Question

What is the value of tangential acceleration in U.C.M?

Answer 1

Hint: In this question take into consideration of the two acceleration faced by the body undergoing a circular motion, one that is centripetal acceleration which is directed towards the center of the circular motion and other one that is tangential acceleration which acts tangentially at the specific point where the object is present. This will help approaching the problem.

Step By Step Answer:
U.C.M refers to uniform circular motion.

Whenever a body is revolting in a circle as shown in the figure they feel two types of acceleration which is given below:

$\left( i \right)$ Centripetal acceleration – Centripetal force is always directed towards the center as shown in the figure this is the minimum required force to hold the body in circular motion.

Due to this force a centripetal acceleration is working towards the center of the circle as shown in the figure denoted by ${a_C}$.

$\left( {ii} \right)$ Tangential acceleration – Tangential acceleration is always tangent to the body in a circular motion as shown in the figure denoted by ${a_T}$.

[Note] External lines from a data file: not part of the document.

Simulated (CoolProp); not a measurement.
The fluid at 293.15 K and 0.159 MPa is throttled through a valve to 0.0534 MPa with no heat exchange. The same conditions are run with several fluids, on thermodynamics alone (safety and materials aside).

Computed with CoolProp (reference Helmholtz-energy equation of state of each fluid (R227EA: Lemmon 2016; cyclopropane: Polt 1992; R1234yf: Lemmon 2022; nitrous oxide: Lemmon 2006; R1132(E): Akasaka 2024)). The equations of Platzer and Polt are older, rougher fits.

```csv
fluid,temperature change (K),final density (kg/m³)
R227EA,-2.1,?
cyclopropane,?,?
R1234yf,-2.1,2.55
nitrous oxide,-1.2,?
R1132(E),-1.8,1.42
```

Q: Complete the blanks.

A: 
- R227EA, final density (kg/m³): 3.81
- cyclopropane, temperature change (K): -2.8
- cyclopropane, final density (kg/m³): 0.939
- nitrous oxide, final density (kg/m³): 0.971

Now there are two types of circular motion which is given below:

$\left( i \right)$ Uniform circular motion – In this type of motion the body rotational speed does not changes i.e. direction of the rotation changes at every moment but magnitude remain same in this case the value of tangential acceleration is zero as there is no change in the magnitude of the rotational speed of the body.

$\left( {ii} \right)$ Non-uniform circular motion – In this type of motion the body rotational speed changes i.e. direction of the rotation changes at every moment and the magnitude of the rotational speed also changes, in this case the value of tangential acceleration is non- zero as there is a significant changes in the magnitude of the rotational speed of the body.

Thus the value of tangential acceleration in case of U.C.M is zero.

Note: One can easily be confused stating that the acceleration is simply the rate of change of velocity and since in circular motion the velocity changes at every point of the circular motion so the tangential acceleration can’t be zero. The fact that since the motion we are talking about is uniform circular motion thus although the direction of velocity keeps on changing but the magnitude remains constant throughout and thus if we differentiate this constant with respect to time to obtain acceleration, differentiation of the constant will eventually be zero.